A stranger in his land: Israeli authorities are detaining a young Palestinian man who has lived in the West Bank since he was 3, until he agrees to "return" to Brazil. The young man has been detained for a year and four months in a ward for illegal aliens awaiting deportation

On February 20, 2017, a 22-year-old Palestinian resident of the Jenin Refugee Camp was arrested by Israeli security forces at a mobile checkpoint in the West Bank. The young man has been held behind bars ever since, with no charges having been brought against him.


The young man was born in Brazil in 1994 to a Palestinian father and a Brazilian mother. In 1997, when he was 3 years old, the family entered Israel through Ben Gurion airport, and moved to the West Bank. A few months later, the father abandoned the family and disappeared. The mother and her children have lived in the Jenin Refugee Camp ever since, where the children grew up and went to school. In 2007 the young man's uncle (his father's brother) submitted a family unification request in the West Bank for the mother and her minor children, but the request was never responded to by Israel, and has not been approved or rejected to this day.


While the Oslo accords transferred authority over the Palestinian population registry to the Palestinian Authority, Israel maintains control over the approval of family unification requests and the issuance of visas to foreigners. For many years, Israel has enforced a restrictive policy regarding family unification in the West Bank, and since 2000, this avenue has been almost completely blocked. Thus, residents of the occupied territories are denied the right to family unification, and their spouse and other relatives are forced to live in the area with only a temporary visitor's visa, or with no legal status at all.


Since his arrest, representatives of the Ministry of Interior have attempted to pressure the young man to leave for Brazil, but he continues to insist that the West Bank is his only home and he has no relationship with Brazil, which he left when he was a toddler.


On May 16, 2018, HaMoked submitted a request to release the young man from custody to the Supervisory Court for Remanded Illegal Aliens. The request included substantial evidence indicating the young man has been living in the West Bank for some two decades, and his removal to Brazil would amount to sending him to an uncertain fate. Additionally, HaMoked presented evidence that Brazil will not accept the young man against his will, and there is therefore, in practice, no way to deport him. High Court case law indicates that given the inability to deport him, he must be released from custody. Additionally, HaMoked noted that the young man's request for family unification (and that of the rest of his family) is suspended to this day by Israel, similarly to thousands of other such requests.

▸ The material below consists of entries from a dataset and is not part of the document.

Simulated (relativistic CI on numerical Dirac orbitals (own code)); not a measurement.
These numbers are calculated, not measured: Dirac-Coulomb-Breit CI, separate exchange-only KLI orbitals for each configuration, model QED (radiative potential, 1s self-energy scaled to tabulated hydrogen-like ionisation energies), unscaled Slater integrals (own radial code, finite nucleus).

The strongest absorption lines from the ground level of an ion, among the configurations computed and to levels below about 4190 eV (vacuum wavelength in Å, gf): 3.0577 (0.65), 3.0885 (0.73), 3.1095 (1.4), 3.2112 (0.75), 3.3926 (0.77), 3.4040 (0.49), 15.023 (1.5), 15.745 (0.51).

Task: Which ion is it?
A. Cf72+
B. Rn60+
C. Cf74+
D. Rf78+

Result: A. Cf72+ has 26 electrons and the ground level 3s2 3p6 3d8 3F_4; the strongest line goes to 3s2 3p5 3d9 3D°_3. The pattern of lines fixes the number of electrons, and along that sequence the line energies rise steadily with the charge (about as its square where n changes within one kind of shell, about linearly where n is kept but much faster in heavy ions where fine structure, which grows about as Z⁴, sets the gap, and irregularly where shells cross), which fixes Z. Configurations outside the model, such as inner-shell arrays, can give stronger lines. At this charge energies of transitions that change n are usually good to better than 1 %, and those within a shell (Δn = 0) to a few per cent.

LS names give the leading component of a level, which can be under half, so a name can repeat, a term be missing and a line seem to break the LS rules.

A hearing was held on the matter on the day the request was submitted. The Court rejected the young man's request for release, ruling that his life would not be at risk if returned to Brazil, and "the described affinity to the Palestinian territories does not amount to special humanitarian conditions necessitating release from custody".


HaMoked will continue to represent the young man vis-à-vis this callous system, and an additional hearing on the matter will take place in the coming weeks. Meanwhile, the young man is concluding the month of Ramadan in an Israeli prison for the second years, separated from his family, though he has been accused of nothing.